Weight of Feelings


I am here again. This time, writing in English. I know some friends of mine have waited for a blog article written in English by me. Actually, only one friend truly waited — and pushed me, more than once. Contrary to what many might think, I am not surrounded by eager voices.
I am simply a person and sometimes forgotten.


This is my first attempt to write a literary text in English. For years, I never dared. But it is not courage that has brought me here today, to begin writing in a language other than my mother tongue. Rather, it is the weight of feelings that demands to be set down—even if not in my native tongue.


We are all human beings. They say that to err is human. Yet when you do something wrong, say something unethical, share a thought that doesn’t fit the “normal”, imagine what is deemed unacceptable, or write words that unsettle others—why do people so quickly turn their backs? Why is it always so hard to express what you truly feel? Why do I carry so much within me, saying nothing, even to those closest to me?


I am simply exhausted—by my own feelings, my dreams, my desires, my passions, and by the tears that have fallen in streets, on buses, in toilets, and in places meant to hide them. Weeping while unloading the dishwasher, feeling lost while cooking, dreaming while ironing. 
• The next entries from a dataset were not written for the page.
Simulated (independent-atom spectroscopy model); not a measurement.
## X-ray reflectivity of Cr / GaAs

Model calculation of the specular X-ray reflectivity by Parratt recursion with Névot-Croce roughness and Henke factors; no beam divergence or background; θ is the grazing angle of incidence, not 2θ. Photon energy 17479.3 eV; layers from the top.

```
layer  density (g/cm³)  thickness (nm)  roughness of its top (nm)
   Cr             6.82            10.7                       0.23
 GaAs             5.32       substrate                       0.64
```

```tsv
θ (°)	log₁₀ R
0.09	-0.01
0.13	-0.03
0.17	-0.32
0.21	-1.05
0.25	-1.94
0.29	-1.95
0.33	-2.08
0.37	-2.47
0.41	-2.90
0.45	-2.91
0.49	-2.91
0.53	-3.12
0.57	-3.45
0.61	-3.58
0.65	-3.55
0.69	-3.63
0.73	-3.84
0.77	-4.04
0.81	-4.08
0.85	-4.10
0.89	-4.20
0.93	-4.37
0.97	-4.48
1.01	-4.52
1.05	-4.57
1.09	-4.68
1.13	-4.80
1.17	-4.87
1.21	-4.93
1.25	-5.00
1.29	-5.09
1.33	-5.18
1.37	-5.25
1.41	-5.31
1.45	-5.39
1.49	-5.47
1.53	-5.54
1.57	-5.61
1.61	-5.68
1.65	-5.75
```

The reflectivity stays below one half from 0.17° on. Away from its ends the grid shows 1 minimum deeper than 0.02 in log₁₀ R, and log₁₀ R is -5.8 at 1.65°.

Once, I listened to that song every single day and even sang along: This is a weeping song, but I won’t be weeping long. I keep weeping. Once, I felt utterly lost, with no sign to help me find my way through life. I keep searching. Once, I dreamed constantly of my academic journey, my life abroad, my career, my future home, the years after graduation, the days when I would finally earn my own money, and of that moment, that day, when I would draw closer to the one I desire. I keep dreaming.


A prominent Turkish author once wrote, “People were hurtful, so I escaped into books.” First, I escaped into books. Then into academia. Later into drawing. Then came life abroad. Now, it is time to write, but to escape from the past and the people with whom I share my days.

I am so weak before people—so diffident, so ashamed.

Ashamed because I cannot speak properly.

Ashamed because I have so much to hide.

Ashamed simply for existing.


I want to be invisible—to erase my presence from this earth, to exist only within sentences, and to dwell in the past, that foreign country known to historians.

Then death comes. This time, it takes a 29-year-old woman—so young, so beautiful. All her troubles, feelings, burdens, wishes, and dreams dissolve into nothingness. Her official identity fades within days, her presence within months, her memories within years, and her words within decades. In the end, everything is as it should be.

Only one desire remains: to lose myself in one’s arms—

the one I think of every second,

the one who heals my soul,

the one whose affection I beg for,

the one with whom I share so much,

And still, the one who breaks my heart, yet I forgive each time.

Because the one who owns me is yet blind to see.